Politics

Boris Johnson considering abolishing TV licence fee as Tories step up war on media


The Prime Minister said he was “certainly looking at” abolishing all TV licences – casting doubt on the corporation’s funding as he toured target seats in the run-up to Thursday’s general election.

Speaking in Washington Tyne and Wear, he said: “You have to ask yourself whether that kind of approach to funding a TV, a media organisation still makes sense in the long-term given the way other organisations manage to fund themselves – that’s all I will say.

“I think that the system of funding by what is effectively a general tax, isn’t it, everybody has a TV, it bears reflection – let me put it that way.

“How long can you justify a system whereby everybody who has a TV has to pay to fund a particular set of TV and radio channels – that is the question.”

The alert came as the chicken Tory leader continued to run away from a prime time grilling with BBC TV presenter Andrew Neil.

The veteran broadcaster launched a furious tirade against the PM’s ongoing no-show saying he had “questions we’d like to put to Mr Johnson so you can hear his replies. But we can’t, because he won’t sit down with us”.

The wheels are coming off the Tories campaign

He added: “There is no law, no Supreme Court ruling, that can force Mr Johnson to participate in a BBC leaders’ interview.

“But the Prime Minister of our nation will, at times, have to stand up to President Trump, President Putin, President Xi of China.

“So it was surely not expecting too much that he spend half an hour standing up to me.”

Mr Johnson appeared to hit back with a warning over the abolition of the licence fee.

“Well, I don’t think at this late stage in the campaign I’m going to make an unfunded spending commitment like that, but what I certainly think is that the BBC should cough up and pay for the licences for the over-75s as they promised to do,” he said.

The BBC could be facing a difficult future

“But at this stage we are not planning to get rid of all TV licence fees, though I am certainly looking at it.”

The PM’s comments came two months after Culture Secretary Nicky Morgan revealed she was “open minded” as to how the BBC was funded.

She told the Culture Select Committee: “I will have decisions and listen to evidence on all sides. What I haven’t seen is any evidence, either way, what a subscription-based system would do in terms of the revenue.

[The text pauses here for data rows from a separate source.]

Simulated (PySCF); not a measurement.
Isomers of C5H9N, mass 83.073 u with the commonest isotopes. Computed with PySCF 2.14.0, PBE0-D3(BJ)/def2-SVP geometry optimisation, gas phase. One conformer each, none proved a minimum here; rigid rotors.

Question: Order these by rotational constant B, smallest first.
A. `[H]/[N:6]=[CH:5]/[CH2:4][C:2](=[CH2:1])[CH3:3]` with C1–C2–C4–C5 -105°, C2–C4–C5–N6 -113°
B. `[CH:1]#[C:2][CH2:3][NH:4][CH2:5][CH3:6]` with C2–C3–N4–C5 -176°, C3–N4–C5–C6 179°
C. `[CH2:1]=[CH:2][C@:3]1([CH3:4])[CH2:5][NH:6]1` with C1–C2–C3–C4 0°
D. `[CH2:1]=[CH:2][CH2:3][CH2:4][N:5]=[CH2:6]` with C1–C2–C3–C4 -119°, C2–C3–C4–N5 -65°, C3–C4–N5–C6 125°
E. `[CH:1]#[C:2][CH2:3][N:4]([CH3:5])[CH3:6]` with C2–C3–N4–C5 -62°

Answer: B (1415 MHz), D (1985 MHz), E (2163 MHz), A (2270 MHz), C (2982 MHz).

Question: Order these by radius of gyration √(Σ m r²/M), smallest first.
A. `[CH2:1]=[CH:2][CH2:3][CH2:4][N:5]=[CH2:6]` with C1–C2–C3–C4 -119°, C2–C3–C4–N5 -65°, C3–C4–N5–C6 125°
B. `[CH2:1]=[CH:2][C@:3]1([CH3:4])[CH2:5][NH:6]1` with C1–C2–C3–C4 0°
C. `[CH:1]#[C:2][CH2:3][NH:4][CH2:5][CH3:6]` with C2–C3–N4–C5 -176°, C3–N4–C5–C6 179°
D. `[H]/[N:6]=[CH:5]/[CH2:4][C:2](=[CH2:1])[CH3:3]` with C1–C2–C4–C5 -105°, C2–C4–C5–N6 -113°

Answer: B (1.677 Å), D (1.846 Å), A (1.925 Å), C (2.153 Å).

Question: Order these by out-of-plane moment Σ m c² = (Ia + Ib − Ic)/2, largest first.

“The licence fee last year raised £3.7billion for the BBC. They obviously have other sources of income as well. So I would need to understand what, if you were going to change, that would do to their income.”

Conservative Campaign Headquarters has already waged war on Channel 4 after the PM was replaced with an ice sculpture during a climate change debate.

And election chiefs last month banned the Mirror from the Tory battle bus.